Having merged with its UK competitor, MyTravel, in 2007, it then survived the bankruptcy of its majority German shareholder. But the synergies envisaged for MyTravel and other acquisitions never quite made it out of the boardroom, and a collection of sizable brands and businesses, including four airlines, continued to trade more or less within their own silos. Despite the company’s multi-billion pound turnover, profit margins were wafer thin.

Time running out

By the summer of 2011, serious cracks were beginning to show. The company, whose falling share price had already seen it ejected from the FTSE 100 Index, was clobbered by a UK leisure spending squeeze and the Arab Spring, which hurt the north African holiday trade. After his third profit warning, the chief executive resigned. A possible £400m rights issue was aborted, and probably just as well, since the market capitalisation had sunk below the £100m mark.
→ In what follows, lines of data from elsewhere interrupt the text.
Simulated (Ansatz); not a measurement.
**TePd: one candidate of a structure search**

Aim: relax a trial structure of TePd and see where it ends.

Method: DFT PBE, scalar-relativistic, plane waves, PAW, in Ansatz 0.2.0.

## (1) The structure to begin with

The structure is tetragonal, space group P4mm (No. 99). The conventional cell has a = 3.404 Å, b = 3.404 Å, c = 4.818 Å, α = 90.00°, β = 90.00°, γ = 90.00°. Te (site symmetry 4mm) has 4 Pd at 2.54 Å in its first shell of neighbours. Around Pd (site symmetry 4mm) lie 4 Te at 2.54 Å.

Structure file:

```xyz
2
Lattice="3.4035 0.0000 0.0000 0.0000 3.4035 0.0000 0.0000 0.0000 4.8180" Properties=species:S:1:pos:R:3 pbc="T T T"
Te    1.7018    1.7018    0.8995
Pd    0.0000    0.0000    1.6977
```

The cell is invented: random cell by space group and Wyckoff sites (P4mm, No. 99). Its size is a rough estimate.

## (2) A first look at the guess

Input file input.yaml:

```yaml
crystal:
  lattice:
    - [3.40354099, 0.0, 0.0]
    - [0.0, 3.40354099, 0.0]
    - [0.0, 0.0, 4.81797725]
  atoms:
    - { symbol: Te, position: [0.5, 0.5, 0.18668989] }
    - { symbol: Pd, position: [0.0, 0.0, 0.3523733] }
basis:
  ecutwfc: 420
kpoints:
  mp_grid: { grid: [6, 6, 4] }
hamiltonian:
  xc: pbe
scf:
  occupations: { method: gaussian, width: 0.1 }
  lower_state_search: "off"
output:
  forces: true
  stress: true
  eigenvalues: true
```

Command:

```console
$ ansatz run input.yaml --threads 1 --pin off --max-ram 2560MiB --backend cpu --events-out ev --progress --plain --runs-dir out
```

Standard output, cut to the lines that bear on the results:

Over the next year, the top team was completely refreshed, starting with a new chairman, Frank Maysmans, a one-time marketing director of Douwe Egberts. A bank group was already providing a £1.2bn credit facility. To that was added an emergency £200m super-senior facility in late 2011, to stop the company running out of cash. If he was going to coax a high-calibre new CEO on board, Mr Maysmans knew he had to get some breathing space from the banks. A maturity extension was negotiated, albeit on harsh terms, including cash sweeps with associated penalties, and warrants.

The facility was now due to be repaid in 2015, shortly before another €400m in senior notes – the bank group insisted that the borrowing matured before the bond. So by the time the new CEO Harriet Green took office in July 2012, the Thomas Cook locomotive had bought itself a bit more track, but it was still steaming headlong towards the potentially fatal buffers of a £1.5bn maturity wall. That was roughly five times the company’s 2012 earnings before interest, taxes, depreciation and amortisation.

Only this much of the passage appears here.